Technical Overview

The diagram above illustrates the different elements of Restspace and how they connect.

Server Instance

In the centre is the Restspace Server Instance. This is built on Deno and is a web server runtime. It is similar to an MVC framework like Express, however controllers (units of code which compute the response for a request on a certain url path) are not written as part of a code base. Instead they are plug-in service components which are loaded at runtime based on a JSON manifest which defines where the source can be read from and a set of configuration values. These components are structured similarly to controllers in Express and as such, Restspace can do anything an Express server can do. 

Component Catalogue

The service components are loaded from the Component Catalogue. Components in the catalogue can be hosted on any url. The core Restspace library will include a set of approved components which will be hosted using IPFS so that consumers can rely on the component code being permanently available.

Auth System

Under Component Catalogue there are two key groups of services. The Auth System includes components which work together to manage authentication. Generally any Restspace instance will require at least the User Data and Auth components. The former stores user data as extensible JSON, the latter handles generation and verification of JWT tokens for simple token-based authentication. Also we have Wallet Connect for generic wallet-based authentication and a Metamask component specifically to handle Metamask. Another component can handle generic OAuth registration and login for web 2 identity providers.

Notification / Messaging

Under Notification / Messaging we have a couple of services to manage web3 and web 2 notifications. EPNS handles cross-chain notifications generated by smart contracts, but requires a stake to be submitted to generate a notification channel in order to avoid spam and to incentivise subscribers. Pub/sub is a generic component for conventional pub/sub messaging systems. 

Adapter Catalogue

The adapter catalogue contains adapters which connect the same service component to a variety of different infrastructure services or APIs which serve a similar function, so that a consistent API to that functionality is available within Restspace. Some examples are shown, for instance Data Adapters connect to different kinds of infrastructure which can provide a key value store. Chain adapters connect to different blockchains via a cache database used for rapid access for the data stored on a blockchain node. 

Workflows

Workflows in Restspace are also called pipelines. A special service component runs pipelines based on description files which specify a series of urls of service components (or in fact external urls) to be called in turn, the response data from one being sent as a request to the next. Pipelines can be triggered by other service components, or directly by web requests. Examples are given of triggers from an Timer service component, as a result of the Discord service component being notified of a message in Discord, or from an EPNS channel in turn triggered by some smart contract action. 

API

The Server Instance presents an API which can be consumed by any client, the example of a custom web app is shown. The web app can itself be hosted and served from the API.

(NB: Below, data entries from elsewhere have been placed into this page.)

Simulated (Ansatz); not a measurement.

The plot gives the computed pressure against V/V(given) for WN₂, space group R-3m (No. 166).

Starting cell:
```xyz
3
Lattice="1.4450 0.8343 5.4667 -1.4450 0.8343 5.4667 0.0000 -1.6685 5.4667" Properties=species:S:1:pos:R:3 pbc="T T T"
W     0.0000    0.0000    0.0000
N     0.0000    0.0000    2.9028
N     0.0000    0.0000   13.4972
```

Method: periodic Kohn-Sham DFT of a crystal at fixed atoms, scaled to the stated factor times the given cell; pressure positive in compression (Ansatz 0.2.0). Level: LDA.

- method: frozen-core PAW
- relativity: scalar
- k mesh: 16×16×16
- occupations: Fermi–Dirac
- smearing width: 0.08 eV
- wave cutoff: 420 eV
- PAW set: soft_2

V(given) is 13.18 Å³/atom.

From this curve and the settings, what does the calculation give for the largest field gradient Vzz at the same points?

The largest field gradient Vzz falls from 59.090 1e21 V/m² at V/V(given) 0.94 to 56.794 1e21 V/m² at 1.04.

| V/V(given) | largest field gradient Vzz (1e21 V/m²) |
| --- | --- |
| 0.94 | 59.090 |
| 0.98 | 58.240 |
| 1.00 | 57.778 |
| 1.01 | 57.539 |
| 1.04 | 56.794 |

Restspace provides two management UIs.

The Low Code UI allows for management of service components configuration directly and for manipulation of data stored in service components with editors. This UI requires some technical knowledge of HTTP requests, JSON and JSON schema, and possibly HTML and HTML templates.

The No Code UI allows for a workflow-oriented construction of pipelines of services. It is simple enough for non-technical ops works to be able to use. A visual editor canvas has service components dragged onto it and connected into pipelines.